Insurance broker Arthur J. Gallagher Group lost a 10 million-pound ($12.8 million) lawsuit against rival Ardonagh Group Ltd. in a case highlighted by racially charged comments that put a spotlight on the cutthroat world of London insurers.
Judge Clive Freedman in London on Friday largely rejected a lawsuit filed by Gallagher over claims that Ardonagh improperly poached two of its executives. He said that the rivalry between the insurers was comparable to that between soccer teams: “Either you play for the team, or you are part of the enemy.”
Nawaf Hasan and Peter Burton both headed up separate divisions of Alesco, a subsidiary of Gallagher, before resigning within a month of each other to join Ardonagh units in 2018. In the weeks that followed, Hasan received abuse from his former colleagues before both men were ultimately sued by Gallagher.
The judge highlighted the remarks of Simon Matson, then Alesco’s chief executive officer, as “abusive and racist.” In a message to another executive, Gary Lashmar, Matson described Hasan as a “complicated fat Arab,” with Lashmar responding “and a very greedy one.”
“I was shocked and hurt by the racist and Islamophobic language used by former colleagues,” Hasan said in a statement. “The judge was right when he said they were like fanatical football supporters. There should be no place where abusive and racist language is acceptable.”
The case won’t help the scandal-hit London insurance industry fix its image problems. Lloyd’s of London, one of the industry’s most venerable names, has faced accusations of endemic sexism. But this is the first time that Gallagher, a U.S. listed firm with a market capitalization of $16.9 billion, has been dragged into the spotlight.
The judge found in favor of the defendants on all but one claim, noting that the fact Burton and Hasan rarely worked together at Alesco made it unlikely they jumped ship in conspiracy with one another.

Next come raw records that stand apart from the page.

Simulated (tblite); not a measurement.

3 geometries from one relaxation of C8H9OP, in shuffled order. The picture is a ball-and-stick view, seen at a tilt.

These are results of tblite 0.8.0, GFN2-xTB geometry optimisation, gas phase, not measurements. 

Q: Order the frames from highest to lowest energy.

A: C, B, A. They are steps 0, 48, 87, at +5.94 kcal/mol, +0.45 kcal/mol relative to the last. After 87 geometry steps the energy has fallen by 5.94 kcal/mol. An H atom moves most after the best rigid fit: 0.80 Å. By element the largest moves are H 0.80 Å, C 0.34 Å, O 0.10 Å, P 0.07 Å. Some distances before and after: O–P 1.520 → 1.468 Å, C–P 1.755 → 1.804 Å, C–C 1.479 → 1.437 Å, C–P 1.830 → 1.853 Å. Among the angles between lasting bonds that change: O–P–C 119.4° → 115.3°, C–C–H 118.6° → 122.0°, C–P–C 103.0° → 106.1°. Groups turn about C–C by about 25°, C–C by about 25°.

A spokesman for Gallagher said that they were disappointed with the result but considered the matter closed. He said Matson and Lashmar declined to comment.
“The language that came to light during the trial is regrettable and not a fair or true reflection of Gallagher’s leadership nor of the firm’s beliefs and culture,” the insurance firm said in a statement.
Ardonagh Chairman John Tiner said he found it “highly regrettable” that Gallagher chose “to pursue their case on the basis of personal attacks which sought to disrupt our business.”